For example, to add the message "Linux up" to the RShim log, run:
bfrshlog "Linux up"
All output from the BlueField Arm console is redirected to the BlueField BMC console for monitoring purposes.
The steps of the re-provisioning process are printed with [<running date> GOLDEN-IMAGE-RECOVERY] prefix and are outlined in the following:
[<running date> GOLDEN-IMAGE-RECOVERY] Checking pcie slot is in reset
[<running date> GOLDEN-IMAGE-RECOVERY] Read golden images from flash
[<running date> GOLDEN-IMAGE-RECOVERY] Set FNP to 0
[<running date> GOLDEN-IMAGE-RECOVERY] Checking rshim interface after SOC hard reset
[<running date> GOLDEN-IMAGE-RECOVERY] Starting ATF/UEFI golden image update
[<running date> GOLDEN-IMAGE-RECOVERY] Finished updating ATF/UEFI golden image
[<running date> GOLDEN-IMAGE-RECOVERY] Starting NIC FW golden image update
[<running date> GOLDEN-IMAGE-RECOVERY] Finished updating NIC FW golden image
[<running date> GOLDEN-IMAGE-RECOVERY] Stop Redfish server
[<running date> GOLDEN-IMAGE-RECOVERY] Configure Recovery image to boot from network
[<running date> GOLDEN-IMAGE-RECOVERY] set FNP to 1
[<running date> GOLDEN-IMAGE-RECOVERY] Booting BFB from network
[<running date> GOLDEN-IMAGE-RECOVERY] Start Redfish server
[<running date> GOLDEN-IMAGE-RECOVERY] Set boot option to default
if halt_hard_reset is 0:
[<running date> GOLDEN-IMAGE-RECOVERY] Finished programming image from network. Start DPU hard reset
if halt_hard_reset is 1:
[<running date> GOLDEN-IMAGE-RECOVERY] Finished programming image from network
[<running date> GOLDEN-IMAGE-RECOVERY] The Reprovisioning process was halted at user's request. To complete the process, please power cycle the device
A failed update prints the following:
[<running date> GOLDEN-IMAGE-RECOVERY] ERROR: aborting process! PCIE is not in reset.
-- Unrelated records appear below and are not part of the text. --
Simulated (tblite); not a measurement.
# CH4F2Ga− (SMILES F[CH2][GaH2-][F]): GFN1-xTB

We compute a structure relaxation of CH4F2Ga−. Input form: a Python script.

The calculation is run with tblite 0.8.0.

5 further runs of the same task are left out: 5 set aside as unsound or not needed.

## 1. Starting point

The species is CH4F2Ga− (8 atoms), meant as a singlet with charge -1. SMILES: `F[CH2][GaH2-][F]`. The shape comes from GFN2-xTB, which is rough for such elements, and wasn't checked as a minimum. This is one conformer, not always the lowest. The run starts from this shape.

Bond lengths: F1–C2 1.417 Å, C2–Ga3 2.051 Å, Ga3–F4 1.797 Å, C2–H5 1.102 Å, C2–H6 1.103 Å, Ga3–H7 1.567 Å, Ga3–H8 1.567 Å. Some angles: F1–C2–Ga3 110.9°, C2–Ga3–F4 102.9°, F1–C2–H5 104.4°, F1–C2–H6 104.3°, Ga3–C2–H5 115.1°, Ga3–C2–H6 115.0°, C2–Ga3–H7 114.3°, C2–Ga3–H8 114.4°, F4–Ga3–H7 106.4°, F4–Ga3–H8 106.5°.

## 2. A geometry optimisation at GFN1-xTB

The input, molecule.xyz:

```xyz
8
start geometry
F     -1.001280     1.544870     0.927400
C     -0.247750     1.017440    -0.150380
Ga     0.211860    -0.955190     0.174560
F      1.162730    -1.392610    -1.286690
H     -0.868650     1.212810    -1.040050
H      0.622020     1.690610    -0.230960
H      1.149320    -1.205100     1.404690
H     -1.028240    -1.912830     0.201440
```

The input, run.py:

[<running date> GOLDEN-IMAGE-RECOVERY] ERROR: Reading golden_image_nic failed
[<running date> GOLDEN-IMAGE-RECOVERY] ERROR: Reading golden_image_arm failed
[<running date> GOLDEN-IMAGE-RECOVERY] ERROR: rshim has not started successfully
[<running date> GOLDEN-IMAGE-RECOVERY] ERROR: pushing ATF/UEFI golden image over rshim failed
[<running date> GOLDEN-IMAGE-RECOVERY] ERROR: programming of ATF/UEFI golden image failed
[<running date> GOLDEN-IMAGE-RECOVERY] ERROR: pushing NIC FW golden image over rshim failed
[<running date> GOLDEN-IMAGE-RECOVERY] ERROR: programming of NIC FW golden image failed
[<running date> GOLDEN-IMAGE-RECOVERY] ERROR: failed to configure image to boot from network
[<running date> GOLDEN-IMAGE-RECOVERY] ERROR: programming of image from network failed: NIC firmware update failed
[<running date> GOLDEN-IMAGE-RECOVERY] ERROR: programming of image from network failed: Installation failed
[<running date> GOLDEN-IMAGE-RECOVERY] ERROR: programming of image from network failed: Failed to get Linux up
Due to line buffering in the BlueField Arm console, buffered output lines receive the same timestamp value in <running date> when they are redirected to the BlueField BMC console.